You can spot the larger, newly relocated Bun House by the gang of people outside looking with wonder at the creations inside: perfect creamy-white closed Cantonese steamed buns prettily stamped with a Chinese character. These help to identify the bun’s filling, among them lamb, pork, beef, chicken, fish and veg. If you can’t read Chinese, the wall menu also makes clear which is which, and the dessert bun comes in its own holder – handy for both identification and catching creamy custard drips.
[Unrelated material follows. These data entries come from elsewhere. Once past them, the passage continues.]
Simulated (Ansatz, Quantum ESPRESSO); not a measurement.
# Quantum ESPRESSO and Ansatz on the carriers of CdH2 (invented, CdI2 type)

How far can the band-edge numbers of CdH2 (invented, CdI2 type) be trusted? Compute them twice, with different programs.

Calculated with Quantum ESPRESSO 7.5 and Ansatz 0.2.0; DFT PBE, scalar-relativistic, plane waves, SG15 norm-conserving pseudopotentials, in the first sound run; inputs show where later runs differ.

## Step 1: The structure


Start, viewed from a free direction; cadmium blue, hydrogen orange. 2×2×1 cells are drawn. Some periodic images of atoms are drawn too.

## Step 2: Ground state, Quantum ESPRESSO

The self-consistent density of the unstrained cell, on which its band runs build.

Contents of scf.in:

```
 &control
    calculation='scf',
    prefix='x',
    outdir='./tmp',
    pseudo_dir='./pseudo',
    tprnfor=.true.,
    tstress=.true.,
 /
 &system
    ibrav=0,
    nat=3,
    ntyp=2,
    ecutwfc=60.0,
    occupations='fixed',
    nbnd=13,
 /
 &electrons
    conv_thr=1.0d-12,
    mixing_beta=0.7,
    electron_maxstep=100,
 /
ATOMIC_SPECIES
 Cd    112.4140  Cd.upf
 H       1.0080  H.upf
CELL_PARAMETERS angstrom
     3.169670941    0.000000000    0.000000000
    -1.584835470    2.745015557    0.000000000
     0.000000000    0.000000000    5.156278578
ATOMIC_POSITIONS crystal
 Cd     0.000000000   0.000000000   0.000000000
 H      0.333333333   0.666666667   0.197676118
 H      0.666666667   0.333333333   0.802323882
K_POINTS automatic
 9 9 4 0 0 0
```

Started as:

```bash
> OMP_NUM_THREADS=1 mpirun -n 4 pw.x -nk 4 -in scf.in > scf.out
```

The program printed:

Because there are only so many buns one can eat, the small but well-though-out menu takes in a selection of small dishes and rice pots too, as well as beer and tea. The buns are as you’d expect – fluffy, light dough wrapped around delicious morsels (ie, more filling, please), but added sides make the whole into a fine lunch. A rice pot of chicken, ginger and spring onions was almost as good as homemade, and chilli tripe, while looking like something out of ‘Alien’, offered a deep and delicious fermented black bean flavour. Sides of smashed cucumber and picked daikon were perfect accompaniments in a space cutely taking its design cues from Hong Kong tea rooms of the 1960s.
Before you leave, be sure to order Bun House’s pièce de résistance, an exploding custard bao of ridiculously rich and messy intensity. It’s the best thing here.